Chris Martin, is one of the world’s biggest rock stars, a species for whom tardiness is all but a right. Yet he was full of apologies when he popped through the door of a Midtown Manhattan restaurant, no entourage in sight, for a recent interview with the NYTimes this week. “I’m sorry I’m late,” he blurted, wearing a slightly stained “Don’t Mess With Texas” T-shirt and loudly colored sneakers, though he had no sunglasses, hat or any other means of celebrity disguise.
But Mr. Martin was actually five minutes early. And in a discussion about the band’s new album, Mylo Xyloto (Capitol), he focused on the “baggage,” as he put it, of being in Coldplay. For a man who has seen millions of faces and soft-rocked them all — his next appointment was flying to Brazil to perform at the enormous Rock in Rio festival — he seemed to know that rock superstardom is not what it used to be.
Having reached pop’s stratosphere just as the music industry was beginning its decadelong crash, Coldplay is perhaps the last in a line of great rock dinosaurs. Its uplifting, arena-filling hooks have helped it sell more than 40 million albums, a feat that scarcely seems repeatable today.
“They are one of the few bands of their generation able to transcend multiple radio formats: rock, alternative, Top 40,” said Tom Poleman, president of national programming platforms for the radio giant Clear Channel. “When you have that formula, it’s like striking gold.”
As baggage goes, that’s all good. But for almost its entire career, Coldplay has had to prove itself a worthy inheritor to the biggest-band title. Once that largely meant overcoming criticism that it was “Radiohead-lite.” Now, with the release of “Mylo Xyloto” on Oct. 24, Coldplay finds itself shouldering a strange burden as one of the only bands capable of sales to rival the juggernauts of pop — making the band’s success or failure freighted with symbolism about the commercial viability of rock.
And how do you make a great, old-fashioned rock album? If you are Mr. Martin — for whom the whole swaggering frontman thing has never come naturally — you start by watching Springsteen and Dylan videos.
“I was watching a lot about ‘Darkness on the Edge of Town,’ and a lot about ‘Blonde on Blonde’ and ‘Sgt. Pepper’s’ and all these real albums,” said Mr. Martin, who at 34 still has the glow of a young man amazed by his good fortune. “And I realized that we had to make a decision. Even though the album is an endangered species, can we try and make a coherent and good one, even if it’s like making a horse and cart at a Nascar conference?”
In conversation, Mr. Martin is as cheerful as his songs are moody, though he hardly seems to finish a sentence without a self-deprecating remark. Joking about the paparazzi who chase his wife, the actress Gwyneth Paltrow, he claims he is so uninteresting that he gets mistaken for actors from movies he wasn’t in: “I get more people approaching me about how good I was in ‘Napoleon Dynamite’ than being in Coldplay,” he said with a grin.

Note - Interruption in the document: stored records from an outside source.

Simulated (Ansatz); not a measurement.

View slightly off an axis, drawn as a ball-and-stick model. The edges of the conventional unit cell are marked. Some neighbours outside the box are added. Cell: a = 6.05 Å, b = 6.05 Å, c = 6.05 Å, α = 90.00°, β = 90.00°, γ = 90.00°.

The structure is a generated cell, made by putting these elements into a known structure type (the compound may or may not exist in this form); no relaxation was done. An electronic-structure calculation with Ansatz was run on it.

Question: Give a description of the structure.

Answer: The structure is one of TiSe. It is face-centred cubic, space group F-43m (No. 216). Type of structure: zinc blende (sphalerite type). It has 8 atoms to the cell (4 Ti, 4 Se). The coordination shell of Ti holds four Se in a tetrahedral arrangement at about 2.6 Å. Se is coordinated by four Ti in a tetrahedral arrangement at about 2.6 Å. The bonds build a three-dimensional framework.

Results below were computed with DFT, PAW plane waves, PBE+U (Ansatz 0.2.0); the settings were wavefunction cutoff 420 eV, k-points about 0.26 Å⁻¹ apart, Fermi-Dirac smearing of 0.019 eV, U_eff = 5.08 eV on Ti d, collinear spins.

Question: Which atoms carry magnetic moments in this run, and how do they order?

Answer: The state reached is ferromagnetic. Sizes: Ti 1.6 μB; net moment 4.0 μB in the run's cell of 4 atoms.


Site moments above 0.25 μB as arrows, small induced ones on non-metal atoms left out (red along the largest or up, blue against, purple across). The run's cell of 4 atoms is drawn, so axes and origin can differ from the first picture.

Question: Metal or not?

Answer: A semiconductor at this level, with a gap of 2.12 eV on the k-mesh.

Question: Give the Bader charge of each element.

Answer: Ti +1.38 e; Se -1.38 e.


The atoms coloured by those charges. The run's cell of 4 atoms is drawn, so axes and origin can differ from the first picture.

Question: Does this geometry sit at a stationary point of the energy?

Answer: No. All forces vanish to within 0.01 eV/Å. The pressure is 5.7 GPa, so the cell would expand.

Coldplay is a 21st-century band with 20th-century ambitions, and for the most part it has achieved them. The band has remained consistently, monstrously popular even as rock has receded from the charts and shrunk as a radio format. Its last album, “Viva la Vida or Death and All His Friends,” nabbed three Grammy Awards and became the world’s best-selling album of 2008, once again setting up great expectations.
There is perhaps no greater 20th-century rock ambition than the midcareer concept album. “Mylo Xyloto” is Coldplay’s stab at it, loosely structured as a love story set in an Orwellian dystopia. But while “concept album” often implies “sales disaster,” “Mylo Xyloto” is filled with the soaring melodies, soft piano and twinkling guitar that Coldplay fans expect, along with some new territory for the band to explore. It even features Rihanna on an R&B-leaning track, “Princess of China.”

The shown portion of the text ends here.